You may wish to pose your question to another forum such as StackExchange: Mathematics or OR Exchange.
The purpose of this forum is to help people become more effective users of CVX and related tools. It is not a general forum about optimization, or even convex optimization, but specifically about the aforementioned software. For that reason, it is a rather firm prerequisite that when asking about a particular model, an attempt should already have been made to implement it in CVX (or TFOCS, for instance).
Unfortunately CVX is simply not a tool that can be used effectively without a good grasp of basic convex analysis and optimization. While we genuinely believe that CVX greatly simplifies the use of convex optimization in practice, it can be very frustrating to use without this knowledge.
Having said that, I do have a couple of observations about the problem that I will share.
First, it is obvious that your model is not feasible. For instance, R=(P_sP_r)/(P_sP_r+P_s+P_r+1) clearly satisfies 0\leq R<1, because the numerator is strictly less than the denominator, and both are nonnegative. Therefore, it is not possible for 1/R\leq 1/10, or equivalently, R\geq 10.

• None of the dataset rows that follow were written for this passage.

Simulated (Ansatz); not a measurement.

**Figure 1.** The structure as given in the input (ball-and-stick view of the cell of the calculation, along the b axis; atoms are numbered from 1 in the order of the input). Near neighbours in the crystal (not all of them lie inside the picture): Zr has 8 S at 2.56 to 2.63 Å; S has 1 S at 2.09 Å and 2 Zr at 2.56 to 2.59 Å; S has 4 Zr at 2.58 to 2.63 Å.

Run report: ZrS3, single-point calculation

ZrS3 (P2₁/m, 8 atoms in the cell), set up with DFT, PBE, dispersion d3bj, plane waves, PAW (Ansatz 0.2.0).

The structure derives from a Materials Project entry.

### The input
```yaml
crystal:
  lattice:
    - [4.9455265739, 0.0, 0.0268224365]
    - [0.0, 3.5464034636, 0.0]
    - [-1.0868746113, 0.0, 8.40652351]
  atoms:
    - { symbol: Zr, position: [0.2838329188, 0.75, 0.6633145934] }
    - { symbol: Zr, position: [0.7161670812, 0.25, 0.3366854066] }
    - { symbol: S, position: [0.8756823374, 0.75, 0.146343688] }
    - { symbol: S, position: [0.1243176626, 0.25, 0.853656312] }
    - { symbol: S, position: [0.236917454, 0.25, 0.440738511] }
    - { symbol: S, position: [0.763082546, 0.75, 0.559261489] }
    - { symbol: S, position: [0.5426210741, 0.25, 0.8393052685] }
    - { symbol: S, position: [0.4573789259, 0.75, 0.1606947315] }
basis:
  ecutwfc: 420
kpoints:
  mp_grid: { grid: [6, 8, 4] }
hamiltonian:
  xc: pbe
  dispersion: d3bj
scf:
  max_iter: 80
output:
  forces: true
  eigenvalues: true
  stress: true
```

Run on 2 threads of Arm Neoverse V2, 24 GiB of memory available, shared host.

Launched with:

Second, suppose the model were corrected to remedy that problem. The question remains how to implement the 1/R quantity in CVX:
$$1/R=(P_sP_r+P_s+P_r+1)/(P_sP_r) =1+P_s^{-1}+P_r^{-1}+P_s^{-1}P_r^{-1}$$
The individual terms P_s^{-1} and P_r^{-1} are handled using the inv_pos
function. Because inv_pos
implicitly constrains its argument to be positive, there is no need to add constraints like Ps >= 0
to your CVX model; they would be redundant.
What about P_s^{-1}P_r^{-1}? There are actually two ways to implement this currently. The first takes advantage of the fact that
$$P_s^{-1}P_r^{-1}=\left(\det\begin{bmatrix} P_s & 0 \ 0 & P_r \end{bmatrix}\right)^{-1}.$$
Given this, we can write it as det_inv([Ps,0;0,Pr])
. Alternatively, we can write it as a nonlinear composition
$$P_s^{-1}P_r^{-1}=(\sqrt{P_sP_r})^{-2}$$
which becomes pow_p(geo_mean([Ps,Pr]),-2)
in CVX. This obeys the nonlinear composition rules in the DCP ruleset: pow_p(.,-2)
is convex and nonincreasing, and geo_mean
is concave, therefore they can be combined.
Combining these, we can write
Rinv = 1 + inv_pos(Ps) + inv_pos(Pr) + pow_p(geo_mean([Ps,Pr]),-2)
in CVX. This is a convex expression that can be used anywhere convex expressions are allowed according to the DCP ruleset.